- Apprentice Lawyer
The Supreme Court today asked the Central government to reconsider the Prevention of Cruelty to Animals (Care and Maintenance of Case Property Animals) Rules, 2017, which provides for confiscation of cattle and vehicles used for cattle transportation even before the person accused of offences under the Prevention of Cruelty to Animals Act, is convicted.
Chief Justice of India, SA Bobde stated that animals are a "source of livelihood" and that Section 29 of the Prevention of Cruelty to Animals Act state that animals can only be confiscated if the person involved is convicted. Hence, Rules cannot run contrary to the express intention of the Act, the CJI said.
The Bench also comprising Justices AS Bopanna and V Ramasubramanian, therefore, said that Central government should amend the Rules failing which the top court will stay its operation.
The Court was hearing a plea by Buffalo Traders Welfare Association challenging the validity of 2017 Rules which allow authorities to seize vehicles used in cattle transportation and send the animals to gaushalas etc.
The petition has challenged the constitutionality of the provisions of Prevention of Cruelty to Animals (Care and Maintenance of Case Property Animals) Rules, 2017 and Prevention of Cruelty to Animals (Regulation of Livestock Markets) Rules, 2017.
The Rules allow a magistrate to forfeit the cattle of an owner facing trial under the Prevention of Cruelty to Animals Act.

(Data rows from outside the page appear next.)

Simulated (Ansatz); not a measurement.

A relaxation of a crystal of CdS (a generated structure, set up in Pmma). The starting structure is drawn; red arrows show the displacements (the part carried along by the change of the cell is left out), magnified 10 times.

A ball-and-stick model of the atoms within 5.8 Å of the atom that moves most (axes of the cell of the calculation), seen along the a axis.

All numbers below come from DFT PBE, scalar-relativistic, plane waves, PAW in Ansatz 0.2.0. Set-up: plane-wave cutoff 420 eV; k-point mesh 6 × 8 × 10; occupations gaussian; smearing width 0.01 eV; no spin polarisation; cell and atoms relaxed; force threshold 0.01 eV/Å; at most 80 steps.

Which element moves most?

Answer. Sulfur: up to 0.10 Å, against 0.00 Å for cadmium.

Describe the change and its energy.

The animals are then sent to infirmaries, gaushalas, pinjarapole, etc. The authorities can further give such animals for “adoption”. In short, a farmer or a traders loses his cattle even before he is adjudged guilty of cruelty under the 1960 Act.
The petitioner pointed out that the Centre had earlier promised Supreme Court that it would amend and re-notify the Rules but nothing has been done so far. The rules are being employed to seize and forfeit cattle from their rightful owners, the association said.
The Rules have emboldened “anti-social elements” to take matters into their own hands and loot cattle traders and it has become a cause for polarisation of society, the petitioner added.
Additional Solicitor General Jayant Sud submitted on Monday that there is evidence of animals being tortured.
CJI led bench stated that then either the law "needs to be amended" or the court will stay its operation.
The government is now expected to file a short reply. The case will be heard next on January 11.